It is no coincidence that when the Cal Poly women’s basketball team is winning, its standout tandem of forwards performs well.
So well, in fact, that senior Jessica Eggleston and sophomore Megan Harrison combined for 78 points, 28 rebounds, 12 assists and six steals over their past two games last week in leading the Mustangs to consecutive victories for the first time since November 2006.
“They complement each other really nicely,” Cal Poly assistant coach Kerri Nakamoto said of Eggleston and Harrison. “Inside-out, one plays perimeter, one plays inside. They can swap equally well from there. They look for each other now. After a year of playing together, they’ve really developed their game together.”
Nakamoto spoke Monday at a weekly athletics department press conference in the absence of head coach Faith Mimnaugh, who was busy recruiting.
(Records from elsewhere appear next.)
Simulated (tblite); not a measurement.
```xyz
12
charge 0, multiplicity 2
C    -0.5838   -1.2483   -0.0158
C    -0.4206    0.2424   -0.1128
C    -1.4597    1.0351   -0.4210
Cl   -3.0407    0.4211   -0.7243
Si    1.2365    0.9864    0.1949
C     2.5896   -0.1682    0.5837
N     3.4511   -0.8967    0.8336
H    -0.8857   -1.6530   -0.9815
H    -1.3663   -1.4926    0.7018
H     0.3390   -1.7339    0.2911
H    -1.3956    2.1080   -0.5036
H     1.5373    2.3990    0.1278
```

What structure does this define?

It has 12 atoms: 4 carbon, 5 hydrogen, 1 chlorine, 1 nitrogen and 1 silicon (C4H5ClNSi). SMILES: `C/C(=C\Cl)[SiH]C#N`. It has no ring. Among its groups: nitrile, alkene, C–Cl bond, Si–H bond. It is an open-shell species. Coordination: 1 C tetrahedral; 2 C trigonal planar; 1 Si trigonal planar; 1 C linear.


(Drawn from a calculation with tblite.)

Eggleston, Harrison and the rest of the Mustangs (7-12, 3-4 Big West Conference) will be looking for their third straight win when rival UC Davis (9-12) visits Mott Gym for a nonconference game at 7 p.m. today. UC Davis is independent of a conference because it is still transitioning from the Division II ranks, but it will officially join the Big West next season.
Cal Poly will be trying to avenge a 78-64 loss at UC Davis on Jan. 11 in which the Mustangs committed 25 turnovers and shot 37.1 percent from the field.
“Last time we played Davis, we played them zone because they have a really good motion set where they run a lot of screens and cuts,” Nakamoto said. “We thought it’d be difficult to match up with them man-to-man.”
One player difficult to match up with man-to-man has been Eggleston, who was named Big West Player of the Week on Monday for the second time in her career. She leads Cal Poly in points per game (13.8), rebounds per game (7.8), assists (54) and is tied for the team lead in steals (40).
Eggleston, who is ninth all-time in points scored at Cal Poly with 927, is 73 shy of becoming the seventh player since the program’s inception in the 1974-75 season to reach 1,000 points in a career.
“Athletically, there’s not a player in the league that can match up with (Eggleston),” Nakamoto said. “She’s worked on her outside shot, which is making her even more of a dangerous weapon.”
That production has been key for an injury-plagued team that is playing without four-year starting point guard Sparkle Anderson, who suffered a season-ending ACL injury Nov. 28. Other players in the rotation who have missed significant time this season include starting shooting guard Toni Newman (leg stress fracture), backup point guard Ashlee Stewart (ankle sprain) and combo guard Kyla Howell (ineligible).
Newman and Stewart have since returned and started in the backcourt Saturday in Cal Poly’s 78-72 Big West win over visiting Cal State Northridge, a game in which they combined for 14 points on 6-for-12 shooting, 15 rebounds, four assists and four steals.
“With all our injuries and stuff, Jess has really been forced to step up,” Nakamoto said. “She’s shouldered a lot of the weight the whole season. We’ve got Toni back now, so there’s not as much pressure on her.”
There is not as much pressure on the upperclassmen as there was earlier in the season because of the improved performances of Cal Poly’s six freshmen, including power forward Bria Fields (9.5 ppg, 5.9 rpg).
“Our freshmen are starting to get comfortable in game experience,” Nakamoto said. “That’s really making a huge difference for us. The seniors all feel more comfortable with the freshmen, leaving the game for them.”
Tonight marks the last game in Cal Poly’s four-game home stand. The Mustangs play four of their final six on the road before the Big West tourney, which runs from March 7 to 10 in Anaheim.
As for the UC Davis game, there are more reasons than meet the eye in terms of it being a rivalry.
“We compete with them for recruits, so it’s big to be able to say we beat them, or at least split with them, in this case,” Nakamoto said.